The premise of Dig Dug is quite simple. Of course, this is a "maze chase" game influenced by Pac-Man, but enough differences were packed in to turn this into a truly unique game. The game's namesake - Dig Dug - is an underground miner equipped with nothing but a "jet-powered shovel" (or, so the instruction manual states) and an air hose attached to a pump. The air hose, of course, is Dug Dug's weapon - he uses it to explode fire-breathing Frygars and balloon-like Pookas. Dig Dug's enemies can be destroyed if our hero manages to dig under a boulder and drop it on the baddies.
And, what's an arcade game without points? Points are scored for each shovel of dirt dug (there are various strata - the deeper Dig Dug tunnels, the more points he scores). Points are scored for blowing up enemies or dropping rocks on them. And, whenever at least two boulders are dislodged, a fruit or vegetable will appear, and those things can be worth quite a number of points if Dig Dug manages to snag one before it disappears.
The thing which makes Dig Dug a truly intriguing game is the fact some subtle strategy is involved. For example, Pooka and Frygars can turn into ghosts and chase Dig Dug, so eliminating enemies early to keep them from ganging up on our hero is important. Furthermore, big points are scored for dropping boulders on enemies, so it's worth the effort to lure them in position to be destroyed. Also, the last enemy on the screen will try to escape after the rest have been eliminated, so chasing him down and giving him the ol' air hose is a good idea.

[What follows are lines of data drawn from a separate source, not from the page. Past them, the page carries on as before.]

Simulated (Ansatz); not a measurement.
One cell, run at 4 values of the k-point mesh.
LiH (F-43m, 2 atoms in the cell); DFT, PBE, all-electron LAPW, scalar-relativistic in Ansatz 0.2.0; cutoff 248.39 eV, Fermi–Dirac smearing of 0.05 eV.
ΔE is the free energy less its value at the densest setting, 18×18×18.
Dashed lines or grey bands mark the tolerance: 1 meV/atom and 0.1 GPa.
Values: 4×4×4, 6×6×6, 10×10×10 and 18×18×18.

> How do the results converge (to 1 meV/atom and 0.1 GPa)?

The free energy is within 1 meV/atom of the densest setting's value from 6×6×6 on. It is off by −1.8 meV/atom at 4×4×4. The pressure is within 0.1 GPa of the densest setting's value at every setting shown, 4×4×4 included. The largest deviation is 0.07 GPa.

Fortunately, virtually all of the elements which made Dig Dug an arcade hit were preserved well in the game. There is, however, a major difference in the game speed. Dig Dug moves slower on the 2600 than he did in the arcade. And, he moves much slower than he did in the Dig Dug port for the 7800 (which, by the way, is a superior game and one of the best available for the system).
The graphics, as one might suspect, aren't exactly great. Regardless, they're pretty good for the 2600. There's a bit of aggravating screen flicker involved, and the "dirt" looks more like horizontal lines than anything else. Dig Dug is rendered in one color, as are the enemies. The Frygar's flame is one color, too - a far cry from the well-animated fire in the arcades and on the 7800. The rocks look like squares and the vegetables flicker like crazy. Still, the game looks pretty clean and the game might not look exactly like the arcade version of Dig Dug, but it's certainly impressive for the 2600.
The sound is very good, too. The music from the arcade game was preserved well and there are sound effects to warn when monsters are about to attack and such like. Considering the sparse sound effects featured in most 2600 titles, this one is a welcome change of pace.
The control is pretty good, too. There's nothing that wrecks a good arcade games like sloppy control, and that's not an issue here. Sure, Dig Dug moves slower than I'd like, but at least it's not too much of a challenge to point him in the right direction and pump enemies full of air.
All in all, this is a very solid title for the 2600. Dig Dug was an absolute hoot in the arcades, and this port retains the all-important gameplay of the classic very well. It's fairly common, too, so grab a copy.